It's actually misleading -- while it is true that `is None` is a 
special case of existence checking, for applications that treat None 
as a missing value, that's not what most people expect "existence" to 
mean, and I'm not convinced that those coming from languages with a ?? 
operator think of it as existence checking either.

That's why they call it Null Coalesing rather than Existence Checking.

Whereas ?? is just unfamiliar enough to keep the user on their toes and 
discourage them from making assumptions. If they know the ?? operator 
from another language, there won't be any big surprises for them. If 
they don't, they should find it documented as both the actual 
implementation in terms of the `else` circuit breaker (for experts!) and 
as a conceptually simpler form in terms of if...else.

* * * 

Whew! Nick, this is a big, complex PEP, and thank you for taking the 
time to write it. But its also hard to understand -- there's a lot of 
detail, and there are places where it is easy for the reader to get 
mislead by their assumptions and only get corrected deep, deep into the 
PEP. At least that's my experience.

I think I'd find this PEP easier to understand if it were split into 
two, like Guido's type-hints PEPs: one to explain the protocol, and one 
to detail the new built-ins and syntactic sugar which rely on the 
protocol. Or maybe that's just me.

I really like this PEP as a way of introducing configurable short- 
circuiting behaviour, without messing with `and` and `or`. That's 
really, really nice. I like your decision to keep the ?. and ?[] sugar, 
as short-cuts for code based on this Circuit Breaker protocol.

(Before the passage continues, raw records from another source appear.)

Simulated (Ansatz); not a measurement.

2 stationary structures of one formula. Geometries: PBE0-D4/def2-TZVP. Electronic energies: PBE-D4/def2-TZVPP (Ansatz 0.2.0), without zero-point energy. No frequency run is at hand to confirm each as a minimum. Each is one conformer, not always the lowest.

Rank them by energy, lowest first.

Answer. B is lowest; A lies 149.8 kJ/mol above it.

But I cannot support the exists() and missing() builtins as they stand. 
I think the circuit breakers themselves work well as a concept, but:

- I think that the names will be more harmful than helpful;

- I don't think that having to explicitly call a circuit breaker is a 
  good substitute for the ?? operator.

If I absolutely had to choose between this and nothing, I'd say +1 for 
this. But if I had to choose between ?? as a operator, and a generic 
circuit breaking protocol with no operator but exists() builtin instead, 
well, that would be a really hard decision.

-- 
Steve